Bruce Springsteen Joins Pro-Gay Marriage Marketing Campaign

Grammy Award-winning artist Bruce Springsteen has stepped up his support for same-sex marriage by starring in a new campaign seeking to change the traditional definition of marriage in four states in the upcoming November elections.

In his ad for "The Four 2012," a pro-gay marriage initiative seeking to influence people in Maine, Maryland, Washington and Minnesota to vote in favor of same-sex marriage, Springsteen is quoted as saying: "I couldn't agree more with that statement and urge those who support equal treatment for our gay and lesbian brothers and sisters to let their voices be heard now." The musician references a statement made by former New Jersey Gov. Jon Corzine, who said that marriage is "a civil rights issue that must be approved to assure that every citizen is treated equally under the law."

The Four 2012 co-founder Brian Ellner said to USA Today that this media push with Springsteen on board was needed to garner further support for their cause. "We have never won one of these votes of the people. This is really a moment to make a statement," he said.

The marriage equality group noted that in the four states they are campaigning, opinion polls have shown that people are leaning in favor of changing the definition of marriage as a union between one man and one woman to include same-sex couples, with Minnesota being an exception.

Earlier this year, a Gallup Poll found that Americans are almost evenly split on whether gay marriage should be legalized. Fifty percent have said that it should become legal – much like President Barack Obama said in May, but 48 percent remain supportive of the traditional definition of marriage.
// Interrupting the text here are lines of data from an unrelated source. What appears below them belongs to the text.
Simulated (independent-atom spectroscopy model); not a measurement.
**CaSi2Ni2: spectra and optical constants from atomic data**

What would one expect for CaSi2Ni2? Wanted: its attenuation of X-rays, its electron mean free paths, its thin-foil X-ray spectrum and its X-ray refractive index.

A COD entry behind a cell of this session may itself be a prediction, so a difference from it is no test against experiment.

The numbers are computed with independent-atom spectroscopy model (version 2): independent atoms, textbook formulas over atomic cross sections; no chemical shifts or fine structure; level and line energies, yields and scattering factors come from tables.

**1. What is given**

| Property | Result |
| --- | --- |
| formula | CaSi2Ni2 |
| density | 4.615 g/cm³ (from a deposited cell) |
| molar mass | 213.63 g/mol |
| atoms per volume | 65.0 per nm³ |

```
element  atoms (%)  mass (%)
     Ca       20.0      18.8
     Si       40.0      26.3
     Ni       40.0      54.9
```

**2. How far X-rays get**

Meanwhile, a Minnesota group petitioning to pass a constitutional amendment that would solidify the traditional definition of marriage has said that it will be launching two TV ads leading up to the final weeks when voters will go to the polls on Tuesday, Nov. 6.

"We are certain our ads will help Minnesotans understand the importance of preserving marriage in our constitution," said John Helmberger, chairman of Minnesota for Marriage.

"Our ads ask an important question: 'Who should decide the definition marriage.' Like most Minnesotans, we think it should be the people, not judges or politicians. In fact, right now there is a court case pending in Hennepin County through which same-sex couples are asking judges to redefine marriage. Powerful legislators want to do the same thing. If they succeed, voters will have lost their say," he said.

One of the upcoming Minnesota ads says: "Marriage is more than a commitment between two loving people. It was made by God, for the creation and care of the next generation."